SCHEDULE:
Week 1: Introduction to the course; general historical background on Russian literature and major writers in comparison with the Western
European literary tradition; selected readings from Pushkin and Lermontov. Begin reading Gogol’s Dead Souls.
Introduction to relevant databases for performing academic research on Russian literature
Week 2: Background on Dead Souls; Katherine Lahti. “Artificiality and Nature in Gogol’s Dead Souls” (1994) handout provided.
Week 3: Gogol Dead Souls; short in-class writing comparing two passages dealing with artificiality and nature in the novel. How does Gogol
reconcile the opposition?
Quiz on Dead Souls.
Optional out-of-class information workshop at the Frohring Library, arranged with a librarian, on how to conduct
academic research
Week 4: Introduction to Dostoevsky’s Brothers Karamazov; historical background and philosophical context; David S. Cunningham.
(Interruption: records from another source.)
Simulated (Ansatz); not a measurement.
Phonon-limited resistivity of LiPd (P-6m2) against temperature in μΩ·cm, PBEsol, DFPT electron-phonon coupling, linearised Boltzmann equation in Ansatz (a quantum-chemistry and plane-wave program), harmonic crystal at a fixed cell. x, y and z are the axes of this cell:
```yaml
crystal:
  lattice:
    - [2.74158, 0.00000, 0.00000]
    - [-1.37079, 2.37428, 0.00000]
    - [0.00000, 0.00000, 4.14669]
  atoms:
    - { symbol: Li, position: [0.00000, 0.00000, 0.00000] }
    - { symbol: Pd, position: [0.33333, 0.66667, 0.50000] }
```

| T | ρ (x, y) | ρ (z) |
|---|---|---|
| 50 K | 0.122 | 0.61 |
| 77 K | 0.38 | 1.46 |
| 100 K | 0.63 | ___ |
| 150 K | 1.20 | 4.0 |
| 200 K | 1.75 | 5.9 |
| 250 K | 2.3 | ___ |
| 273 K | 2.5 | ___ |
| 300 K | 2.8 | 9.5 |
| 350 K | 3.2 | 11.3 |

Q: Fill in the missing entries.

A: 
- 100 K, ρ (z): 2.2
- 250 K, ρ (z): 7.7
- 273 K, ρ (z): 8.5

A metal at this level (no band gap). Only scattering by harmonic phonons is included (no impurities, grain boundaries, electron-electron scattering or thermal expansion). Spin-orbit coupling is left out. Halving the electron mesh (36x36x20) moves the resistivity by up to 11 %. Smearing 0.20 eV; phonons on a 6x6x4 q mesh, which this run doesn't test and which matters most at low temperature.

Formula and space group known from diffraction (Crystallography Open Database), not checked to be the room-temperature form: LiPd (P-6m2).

“Dostoevsky and Nietzsche: The Hazards of Writing Oneself into (or out of) Belief” (2016) handout provided; selected readings from Nietzsche’s The Gay Science, The Antichrist, and Zarathustra, handouts provided.
Week 5: Dostoevsky Brothers Karamazov; discussion of Cunningham and Nietzsche
Week 6: Dostoevsky Brothers Karamazov; How can we summarize Dostoevsky’s moral philosophy in BK? Focus on “The Grand Inquisitor”;
Quiz on Brother Karamazov; 1st draft of short paper due.
Week 7: Background for Tolstoy’s Anna Karenina; Tolstoy’s “What is Art?”; Amy Mandelker “Beyond the Motivations of Realism: Tolstoy, the Victorian Novel, and Iconic Aesthetics” (1993) handout provided;
Final draft of short paper due.
Week 8: Tolstoy Anna Karenina; How is AK working within and deviating from the Victorian novel tradition? What moral paradigm is presented in the novel?
Week 9: Tolstoy Anna Karenina; we will view parts of the recent film production of AK and compare and contrast it with the novel.
Quiz on Anna Karenina
Week 10: Background for Bely’s Petersburg; What is Symbolism? What is a Symbolist novel? Students will be assigned an article to read from Andrey Bely’s Petersburg: A Centennial Celebration edited by Olga M. Cooke, on which they will do a 5-7 minute
presentation in class.
Week 11: Bely Petersburg; Student presentations on Petersburg article
Week 12: Bely Petersburg; Student presentations on Petersburg article; Quiz on Petersburg; Background for Bulgakov’s Master and Margarita; The Soviet Period: how did literature change? what was Stalinist Terror? Students will be assigned an article to read from The Master and Margarita: A Critical Companion edited by Laura D. Weeks, on which they will do a 5-7 minute presentation in class.
Week 13: Bulgakov Master and Margarita; explore Kevin Moss’s companion website
http://cr.middlebury.edu/bulgakov/public_html/timeline1.html
Student presentations on Master and Margarita articles; 1st draft of long paper due.
Week 14: Bulgakov Master and Margarita; We will conclude the course with selected readings from recent Nobel Prize winner Svetlana Alexievich, who affirms her work — although very different in form — is in close dialogue with the polyphonic novels of Dostoevsky and Tolstoy. Final draft of long paper due.